Governments across the world are crafting policy to influence industry practices with the goal of reducing greenhouse gas emissions.
The Canadian government is doing the same through programs such as the On-Farm Climate Action Fund and others. But how effective have these programs been and how do farmers see them influencing what practices they engage on the farm? Earlier this year, RealAgristudies partnered with the Canadian Agri-Food Policy Institute (CAPI) to dive into this topic.
When we asked farmers across the country how much impact existing programs and policies have on increasing the adoption of sustainable farming practices, only 12 per cent said “a lot.” Additionally, 11 per cent said current programs and policies don’t impact practice adoption at all.
In the graphic below, you’ll see that 78 per cent responded that there is a little or very little impact with the current programming. From the perspective of those that say practices need to change, the current programs and policies are not moving the needle.
When we asked farmers across Canada to rate their level of agreement with a number of statements we found that farmers equally believe that past practices should be just as rewarded financially as future changes. Both of these scenarios were rated 4.34 out of 5.

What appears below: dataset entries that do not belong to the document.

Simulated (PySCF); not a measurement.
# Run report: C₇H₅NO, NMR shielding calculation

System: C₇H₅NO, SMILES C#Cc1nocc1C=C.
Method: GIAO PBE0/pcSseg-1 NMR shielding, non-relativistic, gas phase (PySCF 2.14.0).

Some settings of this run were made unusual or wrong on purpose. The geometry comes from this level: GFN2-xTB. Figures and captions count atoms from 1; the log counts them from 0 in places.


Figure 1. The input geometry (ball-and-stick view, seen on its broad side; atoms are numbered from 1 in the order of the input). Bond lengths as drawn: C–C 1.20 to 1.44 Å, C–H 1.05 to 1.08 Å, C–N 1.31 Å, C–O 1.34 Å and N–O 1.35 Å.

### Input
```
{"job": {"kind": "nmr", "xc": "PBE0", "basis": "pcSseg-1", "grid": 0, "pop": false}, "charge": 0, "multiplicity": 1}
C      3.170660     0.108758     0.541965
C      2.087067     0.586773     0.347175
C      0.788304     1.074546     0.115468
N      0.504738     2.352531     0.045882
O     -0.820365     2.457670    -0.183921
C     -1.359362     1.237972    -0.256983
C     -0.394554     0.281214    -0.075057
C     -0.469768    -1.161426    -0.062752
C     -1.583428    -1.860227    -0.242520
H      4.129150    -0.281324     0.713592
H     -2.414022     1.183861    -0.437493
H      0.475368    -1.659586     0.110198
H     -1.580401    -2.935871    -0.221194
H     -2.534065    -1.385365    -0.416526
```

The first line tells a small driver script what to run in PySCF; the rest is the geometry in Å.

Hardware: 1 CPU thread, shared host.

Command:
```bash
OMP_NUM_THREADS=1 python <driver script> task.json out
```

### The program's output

Through our research and anecdotal conversations, we learned that farmers will change practices involving emission reductions if there is an economic return, but not just based on ideological belief. This is perhaps a missed opportunity for policy makers to tap into focusing on economic returns instead of largely on environmental benefits.
Farmers see themselves as great stewards of land and need to be convinced that practice changes impact their business positively. This is likely one of the reasons that the carbon tax has gone over so poorly in farm country — because there is no possibility of an ROI.